Peggy McIntosh

On May 26, Harvard University’s Graduate School of Arts and Sciences (GSAS) awarded the Centennial Medal to WCW Senior Research Scientist Peggy McIntosh, Ph.D. The Centennial Medal recognizes outstanding GSAS alumni whose contributions to knowledge, to their disciplines, to their colleagues, and to society have made a fundamental and lasting impact.

“For Peggy McIntosh’s unflinching commitment to naming white privilege and confronting systemic forces of oppression, and for her powerful conviction that open conversation, grounded in personal experience, can help us work toward a more equitable and just society,” said Emma Dench, dean of GSAS, “we are proud to award her the 2021 Centennial Medal.”

A member of the Radcliffe College Class of 1956, McIntosh earned her Ph.D. in English at Harvard in 1967. After a successful career as a professor of English, American studies, and women’s studies, with appointments at Trinity College in Washington, D.C., the University of Denver, and Wellesley College, she made the choice to focus her attention on equity and justice work.
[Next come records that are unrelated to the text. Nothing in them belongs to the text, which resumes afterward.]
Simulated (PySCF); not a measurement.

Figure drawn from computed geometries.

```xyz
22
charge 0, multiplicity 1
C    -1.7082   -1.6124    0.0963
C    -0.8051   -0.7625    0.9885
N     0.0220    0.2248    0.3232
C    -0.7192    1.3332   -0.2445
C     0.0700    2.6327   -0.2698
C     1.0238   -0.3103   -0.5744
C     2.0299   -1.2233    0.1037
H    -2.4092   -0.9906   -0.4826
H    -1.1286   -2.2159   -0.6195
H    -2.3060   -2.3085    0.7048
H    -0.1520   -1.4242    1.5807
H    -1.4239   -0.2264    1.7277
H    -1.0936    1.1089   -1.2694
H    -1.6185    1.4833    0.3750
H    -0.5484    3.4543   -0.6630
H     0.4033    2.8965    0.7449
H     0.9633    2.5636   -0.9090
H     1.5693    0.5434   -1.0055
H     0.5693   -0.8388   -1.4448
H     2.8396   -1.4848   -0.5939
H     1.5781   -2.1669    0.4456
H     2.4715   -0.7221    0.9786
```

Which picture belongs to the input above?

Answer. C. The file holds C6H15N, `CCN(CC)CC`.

In 1987, she founded the National SEED Project (Seeking Educational Equity and Diversity), which partners with communities, institutions, and schools to develop leaders who guide their peers in conversational communities to drive personal, institutional, and societal change toward social justice.

In 1989, she wrote her canonical essay “White Privilege: Unpacking the Invisible Knapsack,” which remains among the most widely cited sources on the topic of white privilege. She has been at the Wellesley Centers for Women for more than four decades, and continues to advocate for equity and social justice through speaking engagements around the world.

“It was Professor Reuben Brower of the English department who taught us this method of close reading of literature, to the point of reading between the lines,” said McIntosh in accepting the Centennial Medal. “It was in reading between the lines of my life that I came to study white privilege and power in me and around me...Thank you to my beloved colleagues, and thank you, GSAS, for encouraging, with your Centennial Medals, complex understandings of truth—veritas—and encouraging us to be and become better experts at reading between the lines of our own lives, and of our times.”